Area Revenue Protection is a county-based revenue insurance product that pays the producer in the event the Final County Revenue falls below the Trigger Revenue level selected by the producer. The Trigger Revenue is calculated using the higher of the Projected Price or Harvest Price. Individual farm revenues and yields are not considered, so a producer’s individual farm may experience reduced yield/revenue but not receive an indemnity. ARP offers “upside” Harvest Price Protection by valuing lost bushels at the Harvest Price.
ARP-HPE is a county-based revenue insurance product that insures in the same way as ARP, but uses only the Projected Price to determine the loss guarantee.
How Does It Work?
- Both plans use county yields based on National Agriculture Statistics Service (NASS) data.
- The Commodity Exchange Price Provisions (CEPP) are used to determine the Projected and Harvest Prices.
- Both plans pay an indemnity if the Final County Revenue is lower than the selected Trigger Revenue.
What Are the Benefits
- Both are a flexible program that allows the producer to choose between several coverage levels and amounts of protection
- ARP allows the producer to increase Expected County Revenue if the Harvest Price is higher than the Projected Price. ARP-HPE guarantees the producer a set amount of county revenue.
- Subsidized by Federal Crop Insurance Corporation (FCIC) and protects against widespread loss of yield in a county
- Fits well with a full coverage crop hail policy, which provides additional coverages
ARP/ARP-HPE allows the producer to select a coverage level, randing from 70% up to 90% in 5% increments, for each crop, type, and practice.*
Units do not apply for county-based plans. Coverage is based on a producer's crop, practice, and share arrangement.
Per-acre premiums will depend on the county of the insured crop, practice, type and the coverage levels and protection factors chosen by the producer. Higher coverage levels and protection factors result in higher premiums.
Expected County Yield
NASS or other FCIC data sources establish an Expected County Yield per acre for each crop. Planted, harvested, and unharvested acres, in addition to yield trends, are used in establishing these yields.
(Expected County Yield) x (coverage Level) x (Greater of Harvest or Projected Price)

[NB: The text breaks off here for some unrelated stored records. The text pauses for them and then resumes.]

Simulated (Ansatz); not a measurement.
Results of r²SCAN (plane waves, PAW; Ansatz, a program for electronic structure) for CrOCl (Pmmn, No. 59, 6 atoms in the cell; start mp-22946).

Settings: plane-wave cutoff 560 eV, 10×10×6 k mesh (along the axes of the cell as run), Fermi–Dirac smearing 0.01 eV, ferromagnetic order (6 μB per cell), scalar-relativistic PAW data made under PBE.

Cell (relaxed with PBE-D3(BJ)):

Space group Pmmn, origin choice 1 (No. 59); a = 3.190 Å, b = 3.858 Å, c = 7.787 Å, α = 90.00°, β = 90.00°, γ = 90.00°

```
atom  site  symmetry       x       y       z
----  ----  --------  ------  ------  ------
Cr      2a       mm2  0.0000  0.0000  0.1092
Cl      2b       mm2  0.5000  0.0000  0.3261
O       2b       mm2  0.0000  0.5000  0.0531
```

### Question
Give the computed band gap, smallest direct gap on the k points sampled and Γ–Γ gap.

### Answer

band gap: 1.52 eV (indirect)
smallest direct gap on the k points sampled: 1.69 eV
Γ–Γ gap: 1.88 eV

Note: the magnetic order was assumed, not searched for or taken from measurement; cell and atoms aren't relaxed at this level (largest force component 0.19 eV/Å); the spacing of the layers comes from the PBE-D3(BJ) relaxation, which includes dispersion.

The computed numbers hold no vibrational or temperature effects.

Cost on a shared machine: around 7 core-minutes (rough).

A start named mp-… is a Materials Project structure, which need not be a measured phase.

ARP-HPE uses the Projected Price only. If the Trigger Revenue is greater thant he Final County Revenue, then an indemnity is paid.
The Payment Factor is the percentage of loss utilized to determine the indemnity payment.
Producers may not purchase ARP/ARP-HPE and other MPCI coverage for the same crop and year. ARP/ARP-HPE does not include Late Planting Coverage, Prevented Planting, Replant Provisions, unit-by-unit, or acre-by-acre coverage.*
The producer is allowed to select a Protection Factor, from 80% to 120% in 1% increments, for each crop, type and practice. This factor allows the producer to customize their coverage.
Final Policy Protection
(Expected County Yield) x (Greater of Harvest or Projected Price) x (Protection Factor)
This is the amount of coverage the producer purchases. The total indemnity will never exceed the Final Policy Protection.
Final County Yield
The Final County Yields are determined by NASS or other FCIC data sources. The Final County Yields are released in march of the year following harvest.
Final County Revenue
(Final County Yield) x (Harvest Price)
Harvest Price is used for both ARP and ARP-HPE is this calculation. If the Trigger Revenue is greater than the Final County Revenue, then an indemnity is paid.
Loss Limit Factor
The Loss Limit Factor represents the percentage of the expected county revenue at which no additional indemnity amount is payable. This can be found in your county actuarial.